UNITED NATIONS. N. Y. (Sep. 23)
For the first time since the 12th General Assembly opened a week ago, Israel-Arab tensions were today brought specifically into the debate when T. L. MacDonald, New Zealand’s Minister for External Affairs, addressed the Assembly.
Pointing out that the UN Emergency Force and the clearance of the Suez Canal have eased the situation in the Middle East considerably, Mr. MacDonald told the Assembly: “Important as these gains are, they have yet to be consolidated and extended before any lasting achievement can be claimed. This is one of the greatest of the challenges which face the present session of the General Assembly.”
“It is true,” Mr. MacDonald continued, “that quiet prevails on the armistice lines; but the bitterness of Israeli-Arab relations has not been diminished. The United Nations Emergency Force provides a buffer; but the will to achieve a lasting settlement has not yet appeared on either side. Shipping is once more passing through the Suez Canal; but the conditions of passage are by no means satisfactory as long as Israeli shipping is prevented from using the Canal, the provisions of the 1888 Convention will not be fully carried out, and the international character of this waterway will be infringed.”

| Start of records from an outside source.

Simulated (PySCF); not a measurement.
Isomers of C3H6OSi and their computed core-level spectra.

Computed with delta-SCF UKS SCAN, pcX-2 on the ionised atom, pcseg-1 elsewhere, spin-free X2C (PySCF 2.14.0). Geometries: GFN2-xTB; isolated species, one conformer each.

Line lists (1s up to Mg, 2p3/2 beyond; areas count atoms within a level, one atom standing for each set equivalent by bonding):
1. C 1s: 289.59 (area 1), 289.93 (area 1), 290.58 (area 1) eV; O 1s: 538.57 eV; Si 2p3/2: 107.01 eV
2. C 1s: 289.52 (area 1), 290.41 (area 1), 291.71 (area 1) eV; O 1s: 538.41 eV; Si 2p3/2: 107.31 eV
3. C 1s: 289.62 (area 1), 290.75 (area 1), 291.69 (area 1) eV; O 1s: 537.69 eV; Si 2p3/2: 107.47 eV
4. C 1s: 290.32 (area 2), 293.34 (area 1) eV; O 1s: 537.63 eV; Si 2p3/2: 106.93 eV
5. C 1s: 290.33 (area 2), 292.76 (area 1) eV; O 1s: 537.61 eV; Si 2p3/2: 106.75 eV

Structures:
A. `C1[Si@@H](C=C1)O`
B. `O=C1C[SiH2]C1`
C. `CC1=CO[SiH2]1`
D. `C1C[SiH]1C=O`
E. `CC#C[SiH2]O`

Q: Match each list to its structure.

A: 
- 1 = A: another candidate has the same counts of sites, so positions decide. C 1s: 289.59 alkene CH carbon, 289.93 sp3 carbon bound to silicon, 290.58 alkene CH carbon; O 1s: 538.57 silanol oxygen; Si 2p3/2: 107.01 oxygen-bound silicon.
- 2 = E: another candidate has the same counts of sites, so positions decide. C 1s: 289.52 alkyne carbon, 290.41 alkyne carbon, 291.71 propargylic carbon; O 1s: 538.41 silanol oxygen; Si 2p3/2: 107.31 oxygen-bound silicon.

“As the past year has shown, the weaknesses and dissensions of the Middle East increase the ever-present dangers of Communist domination,” Mr. MacDonald continued. He went on to express the view that restoring conditions in the Middle East to the status quo prevailing before last year’s hostilities involving Egypt is insufficient. “The General Assembly,” he said, “must look beyond the result of tensions to its causes, and must work for their removal. We must indeed make up for the years before last year when the problems existed but failed to attract the Assembly’s attention.”
Mr. MacDonald expressed the opinion that the UN cannot afford to do without UNEF “until we are able to resolve the difficulties and tensions which it keeps in check.” He concluded this section of his address by declaring that New Zealand feels that “the effort to deal with the underlying problems of the Middle East must be intensified.”
CANADA SUPPORTS U.N. TROOPS ON EGYPT-ISRAEL FRONTIER
Canada, which first proposed to the United Nations last year the formation of the UN Emergency Force as an international police patrol, still strongly supports UNEF, the General Assembly was told today by John G. Diefenbaker, Prime Minister of Canada. “The Canadian Government is deeply gratified that UNEF has had so large a measure of success in its endeavors, and is willing to continue its contributions as long as it is considered necessary by the United Nations,” he said.
The Prime Minister pointed out that Canada’s troops make up the largest single troop contingent within UNEF, comprising some 1,200 of the total personnel of 6,000. Voicing pride in the fact that the UNEF commander, Gen. E. L. M. Burns, is a Canadian, Mr. Diefenbaker expressed the hope that Gen. Burns would continue in the post in which he has “earned the approval and praise of the most objective of observers.”
At a press conference later, Mr. Diefenbaker said that he “can think of no possible action that could be taken by the General Assembly at this time in regard to the Middle East that would be beneficial either as to present tensions or in the direction of a long-range solution.” As faras Canada was concerned, it had no concrete proposals to offer regarding the Middle East, he stated. In answer to a question about whether he thought the situation with Syria was a threat to the Middle East, he said that the developments in Syria “are not lacking in dangerous potentialities.”